And it's a damn shame that the architect of The Process isn't here to enjoy the light at the end of this long, planned tunnel of Philadelphia 76ers darkness.
Over the weekend, reports emerged that the Sixers finally had cashed in chips accumulated the past four years. The Sixers went for it, and the biggest prize in the 2017 NBA draft, Washington's preternaturally gifted freshman point guard, Markelle Fultz.
The Sixers reportedly would send the Celtics this year's No. 3 pick -- rumored to become Kansas' Josh Jackson, though Duke's Jayson Tatum would fit nicely, too -- as well as at least one more first-round pick (with protections) over the next two seasons.
This gifts long-suffering Philly fans with the following roster, which may have just surpassed the Minnesota Timberwolves as the most potential-filled young roster in the NBA:
Fultz, one of the most gifted scoring guards to come out of college in several years, and who has garnered comparisons to James Harden.

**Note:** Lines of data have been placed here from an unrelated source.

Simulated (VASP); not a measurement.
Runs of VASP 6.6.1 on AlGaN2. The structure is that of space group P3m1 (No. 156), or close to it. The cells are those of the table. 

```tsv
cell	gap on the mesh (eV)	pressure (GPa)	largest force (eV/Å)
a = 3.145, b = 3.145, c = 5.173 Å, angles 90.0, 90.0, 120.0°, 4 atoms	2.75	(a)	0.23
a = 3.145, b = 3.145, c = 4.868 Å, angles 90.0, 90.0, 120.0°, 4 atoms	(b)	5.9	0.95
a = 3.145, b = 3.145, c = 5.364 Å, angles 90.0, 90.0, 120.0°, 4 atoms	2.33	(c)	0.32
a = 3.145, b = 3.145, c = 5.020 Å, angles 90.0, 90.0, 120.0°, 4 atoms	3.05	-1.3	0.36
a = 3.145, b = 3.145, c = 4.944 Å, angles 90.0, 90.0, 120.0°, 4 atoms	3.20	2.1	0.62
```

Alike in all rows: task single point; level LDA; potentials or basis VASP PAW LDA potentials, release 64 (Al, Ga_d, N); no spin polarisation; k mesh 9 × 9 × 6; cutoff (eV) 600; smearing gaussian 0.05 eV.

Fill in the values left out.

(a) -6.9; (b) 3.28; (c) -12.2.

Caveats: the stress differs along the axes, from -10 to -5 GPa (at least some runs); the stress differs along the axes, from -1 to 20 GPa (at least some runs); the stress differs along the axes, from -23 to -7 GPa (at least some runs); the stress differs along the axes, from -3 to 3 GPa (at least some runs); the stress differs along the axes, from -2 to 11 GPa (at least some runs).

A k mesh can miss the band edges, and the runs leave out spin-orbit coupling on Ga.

Ben Simmons, last year's No. 1 overall pick and a player who has a build and a skillset in the mold of LeBron James.
Joel Embiid, the No. 3 pick in 2014, who has battled a bevy of injuries his first three seasons but has still shown flashes of becoming a generational, Hakeem Olajuwon-like big man.
Dario Saric, and Robert Covington, and Jahlil Okafor, Nik Stauskas, Richaun Holmes and plenty more supporting pieces, not to mention tons of cap space.
For all of this, a little more than a year ago, Sam Hinkie was run out of town.
And it may be the most ungrateful move a sports franchise ever has visited upon a brilliant mind who took enormous but calculated risks to save a franchise from longstanding irrelevance.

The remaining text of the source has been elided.